Okay pause and ask yourself. Have you seen this design before? Ooh I bet you have. Are we worried that it will scratching over time? Absolutely ask the iPhone 5 and 5s and don’t forget to look at a year old HTC One M7 while you still at it. But one, we will never get tired of design that looks this good and two, soft metal or not it’s got to take damage better than the cheap plastic on the Note 3. And, seriously you better believe when I say you are going to drop this phone at one point.
The Note 4 is thicker and heavier that most smartphones on the market and reaching across it’s 5.7 inch display with one hand is a daring endeavour best suited to the brave or the foolish (take your pick). It’s display is a super AMOLED panel with a super high resolution 1440 x 2560 (515ppi) that has become a necessity for super high-end smartphones. And, yes it’s exactly as beautiful as the manufacturer says. It’s dimmable to almost absurdly low levels, it’s bright enough to read in broad-daylight and is protected by Gorilla glass 4 technology by Corning. That glass almost extends close to the metal boarder with a tiny expansion gap that has caused a big stir, while we are not really worried about it, it is very concerning from the standpoint of durst incursions so we’ll keep an eye on it and see how that pans out in a few months. Finally, embedded in the glass is a Wacom digitizer capable of over 2,000 levels of pressure sensitivity, which gives life to the s-pen side-loaded in the phone’s bottom edge.
That special stylus is a big part of what makes this phone to be called a Note, so lets talk about it real quick. Samsung keeps adding features to the S-pen suite, but it‘s core function is the same. A fun as drawing on a screen can be, it’s the navigation function that we like best. We’ve said it before that using the S-pen is a pointer for ordinary actions like scrolling and selecting which feels much like using a mouse on a computer. Samsung has added to that experience this year with a new highlight function that makes it easier to copy and paste text, or to look up words in the dictionary. That kind of stuff comes in handy more often than you think, with abilities like annotating photos or using SWIPE on the keyboard. It’s stuff like this rather than the party trick nonsense that will make me sad to leave the Galaxy Note aside after this review. Even if I don’t use it every year, I wish every smartphone had an S-pen and trust me when I say, it’s much more than a simple stylus.
Where the Note 4 stumbles is when it tries to do to much and here Samsung can’t help but fall back at old habits. As I always complain, the company’s third part UI is just so heavy that it can’t avoid keeping you waiting especially in the re-banded magazine now called briefing and the multitasking ribbon, which is being redone to resemble the latest version of Android. Now, this is a very common issue, as we are yet to meet a smartphone that doesn’t lag at some point, but Samsung phones always seem to start slacking down early, which is concerning considering how much raw power phones is packed in it. And, what you get in exchange for that performance hit are features that often seem incomplete for example scrolling with the s-pen only works in certain apps or tossing content between apps is the same story.
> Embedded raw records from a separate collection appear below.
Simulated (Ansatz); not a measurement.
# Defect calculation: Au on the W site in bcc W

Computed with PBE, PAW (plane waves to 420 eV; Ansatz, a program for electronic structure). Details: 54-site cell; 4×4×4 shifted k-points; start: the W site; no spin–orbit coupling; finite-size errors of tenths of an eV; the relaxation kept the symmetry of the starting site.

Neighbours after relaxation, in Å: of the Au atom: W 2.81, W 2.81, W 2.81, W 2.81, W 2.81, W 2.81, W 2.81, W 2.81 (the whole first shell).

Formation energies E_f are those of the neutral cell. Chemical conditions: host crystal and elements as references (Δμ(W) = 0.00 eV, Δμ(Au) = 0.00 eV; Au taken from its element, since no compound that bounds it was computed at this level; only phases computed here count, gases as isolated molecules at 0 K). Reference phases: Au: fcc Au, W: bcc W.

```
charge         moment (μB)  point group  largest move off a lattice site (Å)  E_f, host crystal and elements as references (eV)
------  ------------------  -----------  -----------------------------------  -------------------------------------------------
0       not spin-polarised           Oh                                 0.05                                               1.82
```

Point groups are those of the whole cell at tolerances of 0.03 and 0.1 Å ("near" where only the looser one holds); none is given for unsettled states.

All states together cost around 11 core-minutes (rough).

Functionality is duplicated all over the system, making the phone more confusing than it needs to be. While the company deserves some lee-way for including features that few others are bringing to the table, it is getting a little old giving Samsung a pass on design in exchange for capability. The competition like the LG G3 it’s standing still after-all.
If you’re kind of the power user the Note line was created for, perhaps you will adapt easily to the interface quirks. If so, you will get a feature package that makes the Note feel much more than an ordinary big screen smartphone. You can toss apps into resizable windows, shrink them down to floating orbs or divide them across the screen so you can keep an eye on Facebook while you’re watching YouTube. You can throw photos from a gallery to Evernote memo or you can also Samsung’s s-finder to search the entire system. When the Note 4 remembers that it’s a powerhouse it can do some awesome stuff and it looks better doing it than previous generations do. New transparencies in minimal design give it a more modern feel if you use the stock launcher and the briefing app is so hip looking that you may forgive its sluggishness.
As we expected the Note 4 brings many of the improvements from the Galaxy S5. S-health is more capable than ever thanks to the Note 4’s heart-rate, blood oxygen and UV sensors and even if you cannot make sense of that data, the Coach app will help you get off your behind and move around a little bit. Fatty!!
The finger print sensor is still an awkward swipe sensor, but it‘s much better now than when it debut for the first time on the Galaxy s5. And, speaking of features, there is a whole menu section devoted to making the phone easy to with one hand. On a device as wide as this, shrinking the screen to within a thumbs’ reach is more than a clever add-on it is almost a necessity. This is a feature even the left handed can appreciate if you can master the tricky swipe activation feature.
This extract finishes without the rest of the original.